It’s exciting to see long term contributors bring open source expertise into the graduate educational system, and then to see them bring their education back to the open source world.

Please join me in welcoming David.

Search Committee Nominations Open

June 18th, 2007

It’s time to create the full search committee for the Foundation Executive Director position. I previously posted key requirements. I’ve included them again below, along with some criteria our executive recruiter has found to be important in the past.

If you are interested in being part of the search committee and believe you meet (at least most of) the criteria, please contact me. If you know of someone you would like to see be part of the search committee other than yourself, please let me know. In other words, nominations and self-nominations are welcome.

I thought about creating a clear process for nomination and selection, but decided we can (hopefully) start informally and create process as we go. The one process point that I will start with is that if you contact me privately, or nominate someone else privately, I won’t make those names public until the named person is OK with this. If you have strong thoughts regarding the process, you can post them here as comments or in the governance newsgroup (available via newsreader or mailing list, or via the browser).

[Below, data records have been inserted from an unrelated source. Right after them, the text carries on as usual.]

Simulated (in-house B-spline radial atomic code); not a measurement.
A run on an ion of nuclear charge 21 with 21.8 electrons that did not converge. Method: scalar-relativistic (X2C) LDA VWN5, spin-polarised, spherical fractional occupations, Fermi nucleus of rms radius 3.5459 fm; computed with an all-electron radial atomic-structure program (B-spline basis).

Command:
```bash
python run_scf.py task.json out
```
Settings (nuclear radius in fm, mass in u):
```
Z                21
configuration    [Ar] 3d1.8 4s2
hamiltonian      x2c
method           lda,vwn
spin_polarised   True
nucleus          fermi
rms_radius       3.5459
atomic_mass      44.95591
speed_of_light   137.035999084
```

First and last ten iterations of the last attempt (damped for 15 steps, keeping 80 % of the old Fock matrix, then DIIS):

So please don’t self censor based on shyness, or on your employer.

Everyone should have:

  • Deep understanding of the project and our culture.
  • Ability to communicate the needs of the organization.
  • History of “doing” things within Mozilla.
  • Broad respect from chunks of the Mozilla community.
  • Ability to internalize different perspectives.
  • Ability to work collaboratively, incorporating other perspectives.
  • High discretion, including perhaps willingness to agree to confidentiality obligations (we need to figure out how to treat candidates properly). However this is handled, we need a complete commitment to confidentiality.
  • Commitment to speaking with one voice as a committee.
  • Ability to be a liaison between the search committee and the Mozilla community.
  • High degree of flexibility.
  • Commitment of 15-20 hours for meetings and interviews.
  • Good people assessment skills.
  • Comfortable / excited about the focus of the job.

The group as a whole should have:

  • At least one very good scribe.
  • People with different background and focus areas for the project, (not everyone can be a Firefox only person; there should be one or more people who can articulate what it’s like to be on a non-Fx project) and views about staying broad.

Modules for “mozilla.org staff” activities

June 13th, 2007

In the days before the Mozilla Foundation existed, the Mozilla project was originally managed by a group known as “mozilla.org staff.” Mozilla.org staff was a virtual organization which governed the Mozilla project in general, and did so increasingly unrelated to any employment relationship. Mozilla.org staff managed the project’s day to day activities, and held responsibility for basic technology and policy decisions. Today, some of these functions live in the Foundation — stewardship of the assets, and release of products using the Mozilla name, as examples. So the old model of mozilla.org staff cannot continue unchanged in the world of the Foundation.

Nevertheless, we need a mechanism to address governance issues that are broader than any particular product or project issue. More specifically, we should identify the key activities of the Mozilla project, identify the decision-makers, define the scope of their authority and the criteria by which they are designated.

In the past I’ve thought of trying to modernize or reconstruct a group like mozilla.org staff — a group that would have a set of project-wide responsibilities and obligations. I’ve made several attempts at this. It sounds good in theory, but in reality turned out to be very messy. In the days of mozilla.org staff, there was no Foundation. Trying to create another group in the Mozilla world with another set of responsibilities that would overlap with, or maybe be governed by the Foundation’s Board where required by law, or maybe govern or direct the Board is very complex. And the idea of doing this in a way that people can understand and remember is even more difficult. I’ve stumbled at the effort a couple of times now and find the task pretty daunting.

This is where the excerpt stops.